Starting in September 2023, U of T Engineering’s new certificate in Justice, Equity, Diversity and Inclusion in Engineering will enable undergraduate students to strengthen their knowledge of concepts such as ethics, equity, justice and the interactions between technology and society.
“Social justice continues to be of great concern around the world: how do we ensure that we build societies that are as fair as we can make them?” says Professor Dionne Aleman, Associate Dean of Cross-Disciplinary Programs at U of T Engineering.
“Some people might think that engineering, due to its technical nature, is somehow immune to issues of justice, equity, diversity and inclusion, but certainly it is not. Engineers, like everyone, are impacted by these issues, and they also have a direct impact on them through their work.”
To show how social issues are inextricably linked to the engineering ones, Aleman gives the example of siting a new water treatment plant.

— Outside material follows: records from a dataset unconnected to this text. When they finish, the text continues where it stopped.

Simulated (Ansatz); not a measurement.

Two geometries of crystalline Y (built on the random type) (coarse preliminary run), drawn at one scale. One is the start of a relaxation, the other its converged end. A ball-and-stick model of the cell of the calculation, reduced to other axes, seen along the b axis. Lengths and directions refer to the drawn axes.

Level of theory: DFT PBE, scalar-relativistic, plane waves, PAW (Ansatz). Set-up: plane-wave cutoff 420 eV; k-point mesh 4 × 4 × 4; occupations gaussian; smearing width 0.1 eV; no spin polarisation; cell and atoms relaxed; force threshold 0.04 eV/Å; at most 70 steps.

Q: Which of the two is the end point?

“An engineer designing such a facility would consider the technical, economic and environmental factors. Social factors are very much part of that as well: how do your design decisions impact the communities who live near the site, versus those who are served by it? Are you considering the needs and concerns of those communities in fair balance?”
To earn the new certificate, students will enrol in three courses from an approved list. The courses are divided into three broad categories: equity and justice; technology and society; and ethics and broader considerations.
The courses are cross-disciplinary and are taught by professors from across the University of Toronto. Some are offered by divisions within the Faculty of Arts & Science, such as the Institute for the History & Philosophy of Science & Technology and the Women & Gender Studies Institute.
Other courses are offered by U of T Engineering’s Institute for Studies in Transdisciplinary Engineering Education & Practice, for example: TEP 324 Engineering and Social Justice or CME 259 Technology in Society and the Biosphere I.
“As the engineering student body becomes more diverse, a growing number of our incoming students want to be agents of social change, both for their own communities and for others,” says Mikhail Burke (MSE 1T2, BME PhD 1T8).
While serving as Associate Director, Access and Inclusive Pedagogy at U of T Engineering, Burke was one of the key architects of the new certificate. In January 2023, he became the Manager of Equity, Diversity and Inclusion at U of T’s Division of Student Life.
“Engineering has always been a sociotechnical process — it both exerts social influence and is also shaped by a variety of social factors. The certificate leans into this notion, providing students with an avenue to broach these intersectional topics in the classroom, where learning and discourse can be collaborative in nature. This is something our students value.”
“The Canadian engineering profession’s North Star is to protect society’s wellbeing — this is the value proposition and why engineering is a regulated profession,” says Marisa Sterling, P.Eng., Assistant Dean & Director, Diversity, Inclusion and Professionalism at U of T Engineering. Sterling is also a past president of Professional Engineers Ontario.
“Engineering work done poorly can harm the public, the environment and society’s welfare. And while engineering problems may be viewed as technical in nature, they all will have an ultimate human consequence. We discuss justice in engineering as there are injustices in society. To increase knowledge of these, their history and root causes, helps engineering students better define the problems they are trying to solve and therefore produces engineering solutions that positively consider more people.”
“This certificate encourages students to mirror a practice that all licensed professionals adhere to, which is undertaking continuing competency and seeking out continuous practice evaluation and knowledge in fulfilling their duty to public protection.”